COMMENTARY

In HBO's creepy thriller "The Third Day," Jude Law makes grief the ultimate jump scare

After a season of toggling between fact, legend and lore, "The Third Day" finale shows viewers what's real

By Ashlie D. Stevens

Food Editor

Published October 20, 2020 6:47PM (EDT)

Jude Law as Sam in "The Third Day" (Ludovic Robert/HBO)
Jude Law as Sam in "The Third Day" (Ludovic Robert/HBO)

This story contains major spoilers for the season finale of HBO's "The Third Day."

There's a certain art to a good jump scare. Screenwriter C. Robert Cargill, who worked on the 2012 horror film "Sinister," once described it as "classic misdirection." You coax the audience into looking in one direction, or perhaps lull them into feeling like things are finally safe, then seemingly out of nowhere, there's a shock to the system. The killer is back. A hand appears over the protagonist's mouth. A new monster leaps from the shadows. 

HBO's "The Third Day," which concluded on Monday, has consistently shown a mastery of the emotional equivalent of the jump scare.

In the six-episode limited series, Sam (Jude Law) is lured to Osea, an island off the coast of England, after saving a young girl who had attempted suicide on the mainland. He becomes enamored with the island's customs and some of the residents' adherence to a pre-Christian religion, initially unaware of their more brutal practices. Once the islanders promise that they can reunite him with his son who was kidnapped years prior, he opts to stay, leaving behind his wife, Helen (Naomi Harris) and their two daughters.

Helen, meanwhile, is totally unaware of Sam's location until she receives a mysterious email asking her to come to Osea herself. 

The ensuing hostility between Sam and Helen is neatly built into the show, which is divided into two halves. The first three episodes, labeled as "Summer," are directed by Marc Munden and show Sam's point of view. Philippa Lowthorpe directs the final  episodes, called "Winter," from Helen's point of view as she explores the mysterious island. 
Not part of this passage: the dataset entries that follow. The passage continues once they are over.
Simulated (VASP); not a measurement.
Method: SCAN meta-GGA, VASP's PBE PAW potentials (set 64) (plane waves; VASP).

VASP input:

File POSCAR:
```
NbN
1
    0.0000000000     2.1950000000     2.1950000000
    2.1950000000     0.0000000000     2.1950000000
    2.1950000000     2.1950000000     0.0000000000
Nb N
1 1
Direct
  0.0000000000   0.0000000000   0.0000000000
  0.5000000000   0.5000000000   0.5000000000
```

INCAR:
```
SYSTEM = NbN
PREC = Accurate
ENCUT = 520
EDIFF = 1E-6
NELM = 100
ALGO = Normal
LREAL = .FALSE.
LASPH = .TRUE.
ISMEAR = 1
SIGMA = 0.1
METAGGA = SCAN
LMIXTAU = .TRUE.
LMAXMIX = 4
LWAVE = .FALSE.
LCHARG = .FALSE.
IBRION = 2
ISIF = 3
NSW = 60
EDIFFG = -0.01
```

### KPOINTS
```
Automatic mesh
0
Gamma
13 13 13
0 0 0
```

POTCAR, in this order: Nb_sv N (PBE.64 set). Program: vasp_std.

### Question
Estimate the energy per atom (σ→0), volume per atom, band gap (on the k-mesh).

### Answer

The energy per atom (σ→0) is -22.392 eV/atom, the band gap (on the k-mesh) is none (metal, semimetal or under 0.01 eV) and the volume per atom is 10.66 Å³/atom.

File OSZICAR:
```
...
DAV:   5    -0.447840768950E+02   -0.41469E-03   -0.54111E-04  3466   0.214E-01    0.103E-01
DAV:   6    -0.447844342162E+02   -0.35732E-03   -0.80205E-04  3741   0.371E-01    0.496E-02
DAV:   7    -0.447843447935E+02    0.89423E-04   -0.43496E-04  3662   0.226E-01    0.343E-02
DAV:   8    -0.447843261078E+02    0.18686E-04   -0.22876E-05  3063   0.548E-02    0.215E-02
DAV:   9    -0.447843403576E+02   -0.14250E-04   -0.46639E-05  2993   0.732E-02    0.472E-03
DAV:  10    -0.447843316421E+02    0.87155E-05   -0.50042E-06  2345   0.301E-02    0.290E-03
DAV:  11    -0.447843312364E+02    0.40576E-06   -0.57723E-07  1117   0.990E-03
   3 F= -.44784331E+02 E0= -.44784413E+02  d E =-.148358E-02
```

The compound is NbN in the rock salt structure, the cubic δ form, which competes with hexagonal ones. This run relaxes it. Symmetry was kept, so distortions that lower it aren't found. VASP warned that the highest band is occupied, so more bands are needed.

When she and Sam finally collide in the finale, the series' writers use well-timed shifts in reality to unnerve viewers, especially as they navigate the show's well-established tension between truth, legend, and grief-bolstered dissociation. 

The final episodes opens on Sam turning around and finally making eye contact with his wife after a year apart. But we see him through Helen's eyes, and he doesn't look great. His hair is disheveled, he's wearing a suit that looks like rumpled Mark Twain cosplay, and his eyes betray a kind of dormant wildness, like those of an animal that's become resigned to its life in a cage. 

Helen asks the obvious question, "Why didn't you come home?" 

Sam's response is twofold: His grandfather was born on Osea, something Sam didn't realize until he was informed by the island's inhabitants, and because he shares his blood, Sam had to step up and lead the island as its "Father." Secondly, he says that their son, Nathan, is on the island. 

And he's alive. 

Helen is understandably skeptical. She says that Nathan disappeared 10 years ago and was found dead, a body was buried and everything, but Sam would surely know their own son, right? At least, that's what viewers have been lulled into believing. It turns out — and here's the big emotional jump scare — that nothing could be further from the truth. 

Sam leads Helen to "Nathan," who is preoccupied drawing gory pictures in crayon of people and animals being eviscerated. They exchange cool pleasantries, and viewers are wondering at this point why he isn't running into Helen's arms, or vice-versa. But then it's revealed — that's not her son. 

He's the wrong age — Nathan went missing when he was six and would be 16 at this time; the boy drawing is maybe 10 or 11 — his eyes are the wrong color, and his skin is fairer than Nathan's should be. "He's not even the right color!" Helen screams at Sam. 

"But his hair," Sam counters. The boy's floppy curls are Sam's final tenuous grasp at the reality he's crafted and that we, as viewers, had come to believe through Sam's half of the season.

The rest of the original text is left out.